One of the earliest significant records is a letter sent by the then Armenian Red Cross Chairperson, Maro Papazian, on May 20, 1910, to His Holiness Mathews II in Echmiadzin, Armenia. Papazian wrote about the aims of the organization and that a total of 50 Ottoman gold coins, the proceeds from the first fundraising event, were allocated to a new school being established in Dalvorig (Sassoun). Agnouni’s Visit to Fresno, California, September 1910
Khachadour Malumian, known as Edward (Edgar) Agnouni (1865-1916), toured Europe, and later both the east and west coasts of the United States in 1910. His efforts resulted in bringing together the existing women’s groups under one umbrella.
The first chapter on the west coast was founded in Fresno in 1915.
Initially, the ARS was known as the Armenian Red Cross and held its First Convention with delegates from 33 chapters, in Boston, Massachusetts on May 30, 1915. The convention was held less than five weeks after the initiation of the Armenian Genocide by the Young Turkish government. The eventual loss of 1.5 million lives and thousands of towns and villages from Western Armenia created a humanitarian catastrophe for the Armenian people, with thousands of survivors who were uprooted from their homeland.
The First Convention took the extraordinary step of sending a telegraph to President Woodrow Wilson to intervene on behalf of the endangered Armenian people in the Ottoman Empire. The Convention ratified a plan of action that included fundraising and clothing drive for refugees, training nurses to take care of the wounded, Armenian language courses for its members, and founding Armenian schools, wherever ARS chapters existed. In 1918, the second chapter on the west coast was founded in Los Angeles. In 1919, chapters were founded in Marseille (France), Aleppo (Syria), Bulgaria and Romania.
The second Convention, held in June 1919 ratified the unification of the organization with the Armenian Red Cross formed upon the declaration of the Republic of Armenia. During the two years of the Republic of Armenia, 1918-1920, the International Red Cross recognized the Armenian Red Cross. The ARS was invited to participate in the 10th Convention of the International Red Cross, held in Geneva, Switzerland on March 30, 1921. With the demise of the first Republic of Armenia, and no longer fulfilling the requirements of regulations set by international law, the ARS participated in the convention as an observer.
In 1921, the Armenian Women’s Association of Tavriz (Iran) joined the Armenian Red Cross, and following the February 18, 1921 revolt in Armenia, provided emergency assistance to 10,000 Armenians who fled to Tavriz. The ARS became a moving force behind the efforts of a multi-organizational entity called “Armenian Central Commission for Famine Relief”, which was initiated in January 1922. The commission worked through the ARS offices with assistance from ARS staff and volunteers. By 1926, at the ARS Convention in Boston, Massachusetts, the ARS created the “One Orphan for One Gold Coin” program to repatriate and reintegrate Armenian children back into Armenian communities. The children were freed from Turkish, Kurdish and Arab households, which held them as domestic help.
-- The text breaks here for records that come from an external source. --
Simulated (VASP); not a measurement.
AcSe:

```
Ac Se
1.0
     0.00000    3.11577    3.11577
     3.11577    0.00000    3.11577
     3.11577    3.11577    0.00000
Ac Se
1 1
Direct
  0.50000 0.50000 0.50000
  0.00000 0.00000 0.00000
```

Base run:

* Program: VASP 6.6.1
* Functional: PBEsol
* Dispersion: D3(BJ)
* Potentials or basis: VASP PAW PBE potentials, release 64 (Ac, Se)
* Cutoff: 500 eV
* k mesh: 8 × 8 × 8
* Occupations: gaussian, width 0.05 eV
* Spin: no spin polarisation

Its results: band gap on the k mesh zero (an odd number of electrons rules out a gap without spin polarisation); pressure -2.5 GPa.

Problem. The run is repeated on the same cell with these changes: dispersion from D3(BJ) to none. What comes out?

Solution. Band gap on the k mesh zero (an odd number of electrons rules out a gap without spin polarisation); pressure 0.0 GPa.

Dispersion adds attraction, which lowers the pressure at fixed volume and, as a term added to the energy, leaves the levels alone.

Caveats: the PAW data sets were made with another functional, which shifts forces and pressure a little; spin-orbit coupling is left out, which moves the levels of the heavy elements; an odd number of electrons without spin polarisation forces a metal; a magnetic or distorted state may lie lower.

Expansion In The 30’S And 40’S
By 1930, the ARS was in the following 10 regions: U.S.A., Egypt, France, Greece, Thrace-Macedonia, Iraq, Iran, Bulgaria, Romania, and Syria-Lebanon. Girl scout and young adolescent groups were founded alongside chapters. The Zavarian elementary school was established in Kokinia (Athens, Greece), the ARS Orphanage in Aleppo (Syria), and the “A Drop of Milk” and the Beach Camping programs in Alexandria (Egypt) for needy children.
In 1939, the Society started publishing its official periodical (currently published as Hai Sird). Until February 26, 1946, the ARS operated under the name of Armenian Relief Corps, at which date the 36 years old organization, duly incorporated, assumed its present name, Armenian Relief Society. Since the ARS roots were based on being a “Red Cross”, the organization developed a mission, which included various elements of disaster relief, and assistance during wars and epidemics, in addition to taking on developmental, educational and cultural roles within the community.
A pivotal role that the ARS had was in the lives of Armenian women. As a mostly women’s organization, it flung women into leadership roles, and created an environment where women were empowered to act for the betterment of society. In the days before women’s suffrage, Armenian women took on important roles as advocates for women and children.
The worldwide membership of ARS fosters good fellowship and a common purpose, channeling energies towards the support of the social, educational, health and welfare activities of Armenian communities. The ARS members in the United States fostered ties with chapters in far flung countries and supported programs in those locations as well. Many children were afforded school in developing countries, since far away ARS members raised funds for their tuition and others went around on foot collecting funds for a feeding program for the poor called, “A bowl of soup” (Benag meh geragoor), a program launched in 1942, or summer youth camps for undernourished children.
A single kindergarten through high school, the Hamazkayin Jemaran in Beirut, Lebanon, was the recipient of a world-wide campaign by the ARS, and received $127,000 in assistance in 1947. The second fundraising campaign for the school was held in 1954, and raised $140,000. In today’s dollars, that was $2.5 Million provided to the school within eight years.